As I sat in the crowded terminal on Incirlik AB, Turkey... I had a lot going through my mind. I had just finished a 2 year tour...2 years, in which I experienced a failed marriage, 2 years in which I sent a beautiful 1 year old little girl back to the states with her mother...never to live under my roof again.....2 years in which I went through the Gulf War, and experienced everything from a chemical attack, to capturing a deserting enemy soldier. Working such long hours I honestly don't remember when I slept.
I sat in the ramshackle wooden terminal building, filled with others whose tours had come to an end, and now it was our turn to board the "Freedom Bird", that we all saw land each and every Friday to pick up homebound service men and women. The room was filled not only with those going home, but those who had served with them. There were hugs, laughter...and tears. I sat alone...no one was there to see me off. This Friday night, my flight (co-workers) was on duty. Our job was to provide security for the aircraft on the tarmac, and the fighter jets parked in hardened shelters...and yes to provide security for the nuclear weapons kept on a remote part of the base. It was an important and vital job, no one was expected to come see me off.....

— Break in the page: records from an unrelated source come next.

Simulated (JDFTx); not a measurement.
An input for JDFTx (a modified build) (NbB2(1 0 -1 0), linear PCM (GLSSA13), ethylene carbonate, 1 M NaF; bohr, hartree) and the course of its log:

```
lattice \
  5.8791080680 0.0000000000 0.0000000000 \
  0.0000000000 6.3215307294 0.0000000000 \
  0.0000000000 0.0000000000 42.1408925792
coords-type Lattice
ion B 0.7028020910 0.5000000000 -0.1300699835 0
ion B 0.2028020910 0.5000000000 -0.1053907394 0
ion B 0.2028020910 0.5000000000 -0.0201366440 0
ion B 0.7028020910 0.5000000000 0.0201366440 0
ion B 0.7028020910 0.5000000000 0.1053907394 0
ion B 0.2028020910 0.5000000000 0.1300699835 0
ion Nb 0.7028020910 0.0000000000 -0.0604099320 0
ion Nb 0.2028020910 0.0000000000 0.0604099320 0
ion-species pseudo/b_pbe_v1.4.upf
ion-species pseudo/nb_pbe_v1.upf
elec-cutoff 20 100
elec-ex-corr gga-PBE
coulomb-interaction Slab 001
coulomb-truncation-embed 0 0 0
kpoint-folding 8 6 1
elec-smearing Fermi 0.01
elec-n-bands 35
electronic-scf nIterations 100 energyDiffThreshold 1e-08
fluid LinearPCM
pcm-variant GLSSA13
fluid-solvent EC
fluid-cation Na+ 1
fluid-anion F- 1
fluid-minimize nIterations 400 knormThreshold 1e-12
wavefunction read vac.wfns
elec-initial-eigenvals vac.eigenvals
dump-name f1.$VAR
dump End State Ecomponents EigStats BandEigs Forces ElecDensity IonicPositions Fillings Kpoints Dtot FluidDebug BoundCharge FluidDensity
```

Finally the moment had come...It was time to leave and walk out to the tarmac, climb the stairs and go home...oh yes go home. As we filed out into the night...I stopped....My eyes couldnt believe what I saw there waiting for me. Lining the few hundred feet between the terminal and the 747 were humvees....standing in front of them were the men and women I had come to call the best friends I have ever had in this world...the friends I worked endless hours with...the men and women I got drunk with on more occasions then I am able to remember. The men and women I sat with during times of personal tragedy. They were all there...for me...to see me off. I shook hands and hugged each and every one as I walked to the plane. I boarded the plane..and came home, never to see any of them again.
Tomorrow, I leave another "tour of duty" of sorts....I leave a place I have spent the last 4 years working in, and caring about. I will pack my personal belongings...I will walk out the door...walk to my truck..and I will drive home.